Showing following Riemann Zeta series converges for $\sigma>1$ is considered easy in many sources. Here $s=\sigma+it$.
$$\sum \frac{1}{n^s}$$
A previous post presents the following argument [link].
$$\left \vert \displaystyle \sum \dfrac1{n^s} \right \vert \leq \displaystyle \sum \left \vert \dfrac1{n^s} \right \vert = \displaystyle \sum \left \vert \dfrac1{n^{\sigma + it}} \right \vert = \displaystyle \sum \dfrac1{n^{\sigma}} \left \vert \dfrac1{n^{it}} \right \vert = \displaystyle \sum\dfrac1{n^{\sigma}}$$
That is,
$$\left \vert \sum \dfrac1{n^s} \right \vert \leq \sum\dfrac1{n^{\sigma}}$$
The argument is that since $\sum 1/n^{\sigma}$ converges for $\sigma>1$ (by comparison with integrals for example) so does $\sum 1/n^{s}$.
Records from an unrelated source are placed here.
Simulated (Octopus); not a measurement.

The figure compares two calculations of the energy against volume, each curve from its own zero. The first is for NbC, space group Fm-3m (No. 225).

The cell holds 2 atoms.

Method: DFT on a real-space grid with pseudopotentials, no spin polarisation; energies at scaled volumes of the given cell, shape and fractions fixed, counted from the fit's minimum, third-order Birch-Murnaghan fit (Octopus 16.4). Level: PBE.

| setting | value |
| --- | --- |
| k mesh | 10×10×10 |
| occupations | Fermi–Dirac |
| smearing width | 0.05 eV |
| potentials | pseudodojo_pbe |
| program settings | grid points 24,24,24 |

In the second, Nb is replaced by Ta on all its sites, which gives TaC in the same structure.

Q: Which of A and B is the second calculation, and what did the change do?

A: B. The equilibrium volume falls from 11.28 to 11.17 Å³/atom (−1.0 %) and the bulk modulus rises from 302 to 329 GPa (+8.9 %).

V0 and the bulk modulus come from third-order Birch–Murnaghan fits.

Question: Surely this argument only tells that $|\sum 1/n^{s}|$ is bounded, not necessarily convergent, for $\sigma>1$.
You are missing the theorem that states that if a series converges absolutely, then it converges. If $\sum|a_n|$ converges then $\sum a_n$ converges.
And to prove convergence of $\sum|a_n|$ it's enough to prove it's bounded since it's a series of positive reals.